Just before this collapse, Carl Zeiss Jena and Carl Zeiss Oberkochen had begun to negotiate a unification of the two companies. As negotiations went along, the East German employees became suspicious of Oberkochen's motives, fearing that Zeiss Jena would become nothing but an "extended workbench" (Kets de Vries & Cannizzo, 1992, p. 1004) for Oberkochen.
At the same time, the process of selecting who had to go began. This was done with a great deal of secrecy, and this lack of internal communication led to a lot of rumors. This is a major weakness in the change process leading up to 1991, as this failure to communicate, together with the distrust of the Westerners, lead to unwillingness from employees to cooperate, thus creating another barrier to change. Gattnar should not have kept his employees in the dark regarding what was going to happen with them and the organization as a whole, and should have strived to make sure that the workers understood that the changes being done and the help from the Westerners were necessary and vital to the company's further existence.
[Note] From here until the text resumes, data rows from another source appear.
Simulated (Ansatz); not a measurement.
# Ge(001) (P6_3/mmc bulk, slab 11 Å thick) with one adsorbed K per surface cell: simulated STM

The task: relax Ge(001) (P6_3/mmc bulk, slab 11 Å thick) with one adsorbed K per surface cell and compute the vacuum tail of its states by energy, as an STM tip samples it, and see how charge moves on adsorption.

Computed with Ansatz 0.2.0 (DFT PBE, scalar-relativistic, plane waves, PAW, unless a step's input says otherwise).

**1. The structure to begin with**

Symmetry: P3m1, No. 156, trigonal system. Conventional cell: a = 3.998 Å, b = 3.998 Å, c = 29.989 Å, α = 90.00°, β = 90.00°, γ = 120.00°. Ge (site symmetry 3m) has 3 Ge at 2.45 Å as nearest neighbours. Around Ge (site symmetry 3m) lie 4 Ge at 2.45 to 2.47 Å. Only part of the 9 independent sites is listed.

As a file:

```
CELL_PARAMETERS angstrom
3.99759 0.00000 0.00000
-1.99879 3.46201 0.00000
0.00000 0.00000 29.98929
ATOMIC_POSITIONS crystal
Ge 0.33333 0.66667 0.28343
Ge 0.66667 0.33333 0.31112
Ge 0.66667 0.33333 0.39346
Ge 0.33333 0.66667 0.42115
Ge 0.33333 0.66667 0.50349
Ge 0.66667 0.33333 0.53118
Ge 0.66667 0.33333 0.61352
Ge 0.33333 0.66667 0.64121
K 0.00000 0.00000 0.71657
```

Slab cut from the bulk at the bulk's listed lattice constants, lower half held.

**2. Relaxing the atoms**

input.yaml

After 18 months of negotiations, an agreement to restructure Zeiss Jena with the help of Western management was reached between the Treuhand, Zeiss Oberkochen and the State of Thäringen. This plan included physically dividing Zeiss Jena into two companies, one keeping the name Carl Zeiss Jena GmbH, the other one would be renamed Jenoptik.
Dr Lothar Späth would take on the role as CEO, first for the whole enterprise, and after the restructuring for Jenoptik GmbH. Dr. Jörg Dierolf, agreed to be second in command to Dr. Späth. When Dr. Dierolf arrived in Jena, the situation facing him was rather chaotic. Gattnar and his top management team were still on board, but did not really have any formal power anymore, and they had done nothing to assist Dierolf at his arrival. Gattnar had also signed off a chaotic organization chart just before Dierolf arrived, without him being aware of it. This behavior on Gattnar's part is quite similar to Biermann's behavior, and thus Gattnar had gone from being a change agent to a status quo agent, posing as a barrier to change, just like his predecessor.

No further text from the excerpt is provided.